Saturday, August 01, 2009

More on the end

Whew, this has been a long time in coming. I apologise. I have had everything but the film to do this past month. Now it is officially August it is time to get back to it. I have nearly a month to get ready for Norway.
So I promised more on the ending. I have known for a while that it needed work. It was John who asked back at Christmas time, seeing the old edit, 'so, what happens at the end?'
First some comment from David. I am going to paraphrase. Remember in my last post, so long ago, that David changed his mind about the last shot after seeing the edit?
A problem might be that the pace, the shooting style, all the elements are the same as the other parts of the film. Perhaps they need to change and evolve? What about a different approach to the storytelling, shooting, editing and sound? Perhaps there is a faster pace as Claire moves through the forest?

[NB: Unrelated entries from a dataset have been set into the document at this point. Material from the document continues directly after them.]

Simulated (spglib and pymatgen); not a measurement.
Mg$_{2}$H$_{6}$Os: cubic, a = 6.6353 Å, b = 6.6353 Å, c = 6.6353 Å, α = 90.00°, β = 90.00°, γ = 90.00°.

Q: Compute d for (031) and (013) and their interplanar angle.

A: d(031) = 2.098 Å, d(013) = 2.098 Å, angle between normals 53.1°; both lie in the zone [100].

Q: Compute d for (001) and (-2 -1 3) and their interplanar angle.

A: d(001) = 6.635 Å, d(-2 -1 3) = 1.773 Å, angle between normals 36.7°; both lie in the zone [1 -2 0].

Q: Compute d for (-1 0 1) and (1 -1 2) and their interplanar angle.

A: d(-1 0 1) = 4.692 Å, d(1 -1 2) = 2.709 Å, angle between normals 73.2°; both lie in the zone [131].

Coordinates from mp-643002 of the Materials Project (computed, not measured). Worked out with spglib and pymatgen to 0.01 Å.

David even detailed a sequence of shots that begins when Claire leaves her sister at the cabin and arrives at the final shot. I am not going to detail this here as I am going to meet David to work through this sequence on video.


I think that the new edit made the final shot work, but I think it was really down to the last shot but one: the shot of the mountainside. Prior to that I think the sequence of the landscape images works, but perhaps would work better with being set up: that is if Claire is absent in these shots she needs to be present before then. This means setting up something where we find her in the forest in a sequence between leaving her sister and this sequence.
More ideas below...but first some of the comments from David on the ending:
So altogether...
We create another part at the end, along with the first three, a part that starts after her view of her sister below and runs to the final shot. This includes a sequence of landscape shots where Claire is absent, it doesn't need her. This final sequence will develop the language of the film, perhaps a slower film stock (64ASA), a wider lens (we may to have borrow one!), perhaps a different pace for Claire, a different way she moved through the landscape, and then more. In what happens there is a difference too. I have been imagining images of her, capturing as if an animal, that is not self-conscious, instinctive, as a part of the place. A landscape, trees and shrubs, a small creek. It is light at the top, but down low, where the shrubs are concentrated it is dark, filled with shadows. We have not seen Claire for sometime so it takes some to make her out at the bottom-right of the frame, crouched over, concentrating on some task. We don't know what. Yes, she is drinking from the creek, like an animal at the watering hole. We come closer. She continues to drink, then looks up, hearing something. Then we write the sounds with the images, that is instead of sounds being an adjunct of the image, rather the images picture the sound, eg. we see what is making noise. Again we have left Claire behind.
We eventually reach the shot of the mountainside that presently work so well - JC calls this is Ozu shot. We use the last shot, but we also create other shots which build it, eg. fragments of her or the place, with perhaps her out of focus (soft) in contrast with the a sharp image in the foreground. The idea is that we play with the idea that she is a part of the landscape, using focus, light and shadow...
Is that what happens between leaving Natalie and the final shot?
Well more on this later this week after I meet with David. I promise to be more involved this month.